On Saturday night, Theresa McCluskey, 42, of Hicksville was at a bar in Penn Station with three friends as they waited for a train and watched All-Star pitchers Roy Halladay and Tim Lincecum in the first game of the NLCS.
"We pay enough money for every station that we get now," she said. "Why subject us to not having our stations that we paid for originally?"
"We'll have to come out to the bar, spend more money," she added, laughing.
According to Cablevision, the dispute is about $80 million, to be precise. The cable company says that News Corp. is asking for that much more a year for access to 12 Fox channels, including those in dispute. That would more than double the yearly rate to $150 million, says the company, which is demanding that Fox enter into binding arbitration.
Fox, meanwhile, blames Cablevision Systems Corp. "In an effort to avoid this very situation, we started this process in May and made numerous reasonable proposals," Mike Hopkins, president of Fox Networks Affiliate Sales and Marketing, said in an earlier release.
"As long as there is a serious effort on the part of Cablevision, we will be at the table," Fox spokesman Scott Grogin said Saturday. "We want to settle this as quickly as possible."
After negotiations ended later in the day, Cablevision issued a statement accusing News Corp. of using the sporting events "to hold viewers hostage," calling it shameful.

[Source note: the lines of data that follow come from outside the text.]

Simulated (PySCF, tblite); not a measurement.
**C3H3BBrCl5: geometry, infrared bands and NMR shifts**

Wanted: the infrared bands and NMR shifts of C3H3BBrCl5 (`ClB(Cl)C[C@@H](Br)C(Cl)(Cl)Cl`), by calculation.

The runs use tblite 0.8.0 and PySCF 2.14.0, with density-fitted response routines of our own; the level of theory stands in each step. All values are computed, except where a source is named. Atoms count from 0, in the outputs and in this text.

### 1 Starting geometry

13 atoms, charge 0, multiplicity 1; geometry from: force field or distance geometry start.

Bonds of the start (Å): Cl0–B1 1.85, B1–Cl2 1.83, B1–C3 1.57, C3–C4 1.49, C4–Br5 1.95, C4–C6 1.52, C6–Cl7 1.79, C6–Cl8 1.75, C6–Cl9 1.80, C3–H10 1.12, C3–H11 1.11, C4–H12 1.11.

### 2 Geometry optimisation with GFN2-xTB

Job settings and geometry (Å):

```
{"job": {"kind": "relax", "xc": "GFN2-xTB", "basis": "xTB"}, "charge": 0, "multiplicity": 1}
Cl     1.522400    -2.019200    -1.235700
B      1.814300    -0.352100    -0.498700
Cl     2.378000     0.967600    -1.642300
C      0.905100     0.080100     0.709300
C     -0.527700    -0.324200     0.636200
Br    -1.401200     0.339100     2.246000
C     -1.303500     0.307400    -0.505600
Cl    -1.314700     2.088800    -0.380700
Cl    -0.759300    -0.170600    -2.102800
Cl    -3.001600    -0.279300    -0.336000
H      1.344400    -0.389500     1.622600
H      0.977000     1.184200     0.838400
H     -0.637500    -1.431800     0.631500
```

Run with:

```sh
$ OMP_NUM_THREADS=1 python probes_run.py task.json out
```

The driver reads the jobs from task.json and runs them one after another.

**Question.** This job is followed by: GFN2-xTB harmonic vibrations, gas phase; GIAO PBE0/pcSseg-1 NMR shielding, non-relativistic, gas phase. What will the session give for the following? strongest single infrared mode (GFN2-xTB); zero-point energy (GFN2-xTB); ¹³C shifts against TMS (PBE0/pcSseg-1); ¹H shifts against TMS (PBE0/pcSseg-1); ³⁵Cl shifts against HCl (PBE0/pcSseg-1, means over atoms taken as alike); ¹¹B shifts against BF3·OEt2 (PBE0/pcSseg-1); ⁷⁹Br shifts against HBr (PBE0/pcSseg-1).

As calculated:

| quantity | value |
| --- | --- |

By Saturday afternoon, Cablevision's Internet customers were blocked from watching Fox content on the network's website and on the video site Hulu, prompting Rep. Edward Markey, D-Mass., to call on the Federal Communications Commission to broker an agreement and step in to "defend Internet freedom and consumer rights."
A person familiar with the situation who wasn't authorized to speak on the record said online video access would be temporarily restored by the evening to accommodate Cablevision Internet customers who paid for cable television services through other providers not involved in the dispute.